Saturday, February 13, 2010

Luxembourgish Feast

On Thursday night, I joined a group of our students (and our Dean) at a cooking class. Held at a  former professor's house, the evening was all about eating in Luxembourg - the structure of the meal, cooking using only ingredients from the country, and discussing why Luxembourgers eat the way they do.

It was like a Luxembourgish Thanksgiving feast (I told the husband that I was going to end up rolling down the street)

So, what do they eat in Luxembourg? 50 years ago, only things that could be grown or found in Luxembourg. Now they can import pretty much anything, but for this particular evening, we cooked a Luxembourgish feast at its purest.

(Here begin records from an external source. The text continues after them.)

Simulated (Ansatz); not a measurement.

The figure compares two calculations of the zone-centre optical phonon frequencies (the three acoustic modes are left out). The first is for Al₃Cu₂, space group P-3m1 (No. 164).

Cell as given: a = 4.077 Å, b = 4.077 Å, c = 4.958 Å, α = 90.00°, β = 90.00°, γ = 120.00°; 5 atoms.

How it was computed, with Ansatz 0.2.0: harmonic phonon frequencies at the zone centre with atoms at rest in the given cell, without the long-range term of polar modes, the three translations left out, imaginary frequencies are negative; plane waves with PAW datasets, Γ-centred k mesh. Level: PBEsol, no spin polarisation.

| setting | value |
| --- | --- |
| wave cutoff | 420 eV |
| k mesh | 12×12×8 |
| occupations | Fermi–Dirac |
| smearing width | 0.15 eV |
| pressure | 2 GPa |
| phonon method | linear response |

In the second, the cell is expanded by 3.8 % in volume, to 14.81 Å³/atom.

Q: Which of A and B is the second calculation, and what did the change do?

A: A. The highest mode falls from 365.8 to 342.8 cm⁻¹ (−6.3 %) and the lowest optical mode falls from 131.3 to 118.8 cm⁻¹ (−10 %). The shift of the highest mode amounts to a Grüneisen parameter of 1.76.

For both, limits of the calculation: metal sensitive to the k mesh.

We began with the aperitif - a Luxembourgish cremant (the equivalent to Champagne, made near the Mosel), pastry wrapped pate, bread (made in the Ardens) with cheese, and a very interesting meat 'jelly.'


First course: Gekrauselt Zalot or Frisee Salad

1 head of frisee lettuce
1 clove of garlic, 1 shallot
4 slices smoked speck
bread cubes fried in butter

Vinaigrette:
1 tablespoon mustard
salt, pepper
2 tablespoons red wine vinegar
Worcestershire sauce
cream
*notice there's no oil? Oils used to be very rare (no olive or walnut trees), but cows were not - so they used what they had!

The salad was served with Grompere Kichelcher or Potatoe Fritters
1 kg potatoes
3 onions
2 shallots
4 eggs
parsley, salt, peper
3 tablespoons flour
oil for frying

Shred the potatoes, using a grater, into a cloth. Press out all the excess moisture from the shredded potatoes. Mix in chopped parsley, shallots and onions. Add the beaten eggs, flour and salt and pepper to taste. Form flat cakes out of the potato mixture and fry them into the hot oil until golden brown on both sides.

The main course was Paschteit or Vol-au-vent

1 dressed chicken
coarse salt
100g fresh mushrooms
peppercorns, cloves and bay leaves
4 vol-au-vent or puff pastry circles with a lid

Place the chicken together with the vegetables, bay leaves, cloves and peppercorns in cold water and cook for 2 hours. Prepare a roux (a combination of butter and flour cooked together) for the sauce. Add some of the chicken stock to thicken the sauce. Season with salt, pepper and nutmeg. Cube the chicken and sweat the mushrooms in a tablespoon of butter. Put everything together in the sauce, adding lemon juice to taste, before filling the vol-au-vent.


And dessert? Delicious, delicious apple crumble. 

Unfortunately, I don't have an exact recipe, but it was the most basic of crumbles. Apples baked down until they were like a really chunky apple sauce, topped with a flour, sugar, butter crumble topping.

Simple, tasty, and the perfect end to an amazing meal.